Settle said wood ducks are not doing as well in northern areas, and that's oe reason for the early shooting days here. The idea is to put more pressure on local birds so there is less pressure when migrating wood ducks arrive from the north later in the year.
He said wood duck habital has improved dramatically in this region over the last 20 years, in part because of the re-establishment of thriving beaver populations.
Beaver dams provide the kind of backwoods ponds wood ducks need. They are puddle ducks that nest in trees and they need shallow ponds streams to feed in.

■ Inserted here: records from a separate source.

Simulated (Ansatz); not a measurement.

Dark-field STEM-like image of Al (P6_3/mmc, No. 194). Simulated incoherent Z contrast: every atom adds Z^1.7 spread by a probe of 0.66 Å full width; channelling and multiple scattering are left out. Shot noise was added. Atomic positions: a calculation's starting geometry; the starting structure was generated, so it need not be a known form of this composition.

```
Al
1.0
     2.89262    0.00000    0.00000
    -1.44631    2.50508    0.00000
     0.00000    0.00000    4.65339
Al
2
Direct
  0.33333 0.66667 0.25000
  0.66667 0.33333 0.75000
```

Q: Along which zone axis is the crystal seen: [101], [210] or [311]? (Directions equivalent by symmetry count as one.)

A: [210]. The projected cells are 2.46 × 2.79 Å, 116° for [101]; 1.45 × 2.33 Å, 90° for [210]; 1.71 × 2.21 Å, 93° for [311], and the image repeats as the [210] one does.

Even if there are abundant wood ducks, Charlton doesn't feel right about the early hunting. "I see no point in it. I think extra days at the end of the season make more sense. The birds are stronger and they are fully mature. Anyway, it just doesn't seem right to be duck hunting when the weather's hot."
As for the blue-winged teal, their appeal is narrower because they hold to brackish and freshwater tidal marshes, which are neither as widespread nor accessible to casual hunters as the wood duck habitat.
Blue wings are smaller than the 1 1/2-pound average wood ducks, generally weighing in at about a pound. In the bag their point value is 10, so the daily limit is 10 birds.
One thing is certain the brief early season is having an effect on the total take of both species in Virginia.
In 1975, when there was no early shooting, wood ducks comprised 5.8 per cent of all ducks taken in Virginia. Last year, with the first early season, woodies were up to 9.4 per cent.
Blue-winged teal made up only half of one per cent of ducks taken in 1975. Last year they jumped to 3.3 per cent.